Outage with CopperEgg App
Postmortem

Cause - Nestdb B cluster’s master server stopped due to AWS maintenance.

Prevention - Switched slave as a master on Admin to prevent the data loss for sites using nestdb B clusters and stopped push replicator service in master. Removed entry of nestdb-b-1 server which was stopped. Later started all the services of that server which got stopped and manually replicated all the data that running master server (nestdb-b-4) collected meanwhile repairing another server so that both the servers have the same data files and are in sync with each other. Then started the push replicator service in the master and waited for the Journal Queue to drop to 0. After that added nestdb-b-1 server to the admin as a slave.

Data Loss - There was a data loss before we switched the nestdb-b-4 as a master on admin and removed nestdb-b-1. For one hour nestdb-b-1 entry was there on admin as master hence some data loss from 2.55 p.m IST to 3.55 p.m IST.

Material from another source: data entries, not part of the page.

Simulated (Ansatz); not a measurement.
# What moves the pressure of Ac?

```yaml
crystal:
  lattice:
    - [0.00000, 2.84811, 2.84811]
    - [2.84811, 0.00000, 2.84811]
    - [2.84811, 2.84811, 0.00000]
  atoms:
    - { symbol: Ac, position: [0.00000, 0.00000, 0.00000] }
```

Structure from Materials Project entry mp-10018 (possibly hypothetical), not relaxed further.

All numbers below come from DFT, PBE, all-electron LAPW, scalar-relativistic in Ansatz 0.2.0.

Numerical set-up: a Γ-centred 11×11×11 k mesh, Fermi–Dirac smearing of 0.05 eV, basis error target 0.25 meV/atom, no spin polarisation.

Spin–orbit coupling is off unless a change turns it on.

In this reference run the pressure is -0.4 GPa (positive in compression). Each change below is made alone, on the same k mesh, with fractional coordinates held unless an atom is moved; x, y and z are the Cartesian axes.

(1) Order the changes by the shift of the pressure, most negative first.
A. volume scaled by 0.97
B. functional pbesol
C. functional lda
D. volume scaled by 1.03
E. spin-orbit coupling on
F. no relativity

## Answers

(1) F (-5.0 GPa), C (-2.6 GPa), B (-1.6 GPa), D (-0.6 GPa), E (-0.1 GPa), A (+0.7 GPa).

Posted Feb 24, 2021 - 00:04 CST

Resolved
This incident has been resolved.
Posted Feb 16, 2021 - 09:56 CST
Update
We are continuing to investigate this issue.
Posted Feb 16, 2021 - 05:11 CST
Investigating
NGINX has crashed in one of our data store servers due to an underlying hardware issue. Engineering has been notified and they are investigating this
Posted Feb 16, 2021 - 05:10 CST
This incident affected: Web Application Interface and Alerting.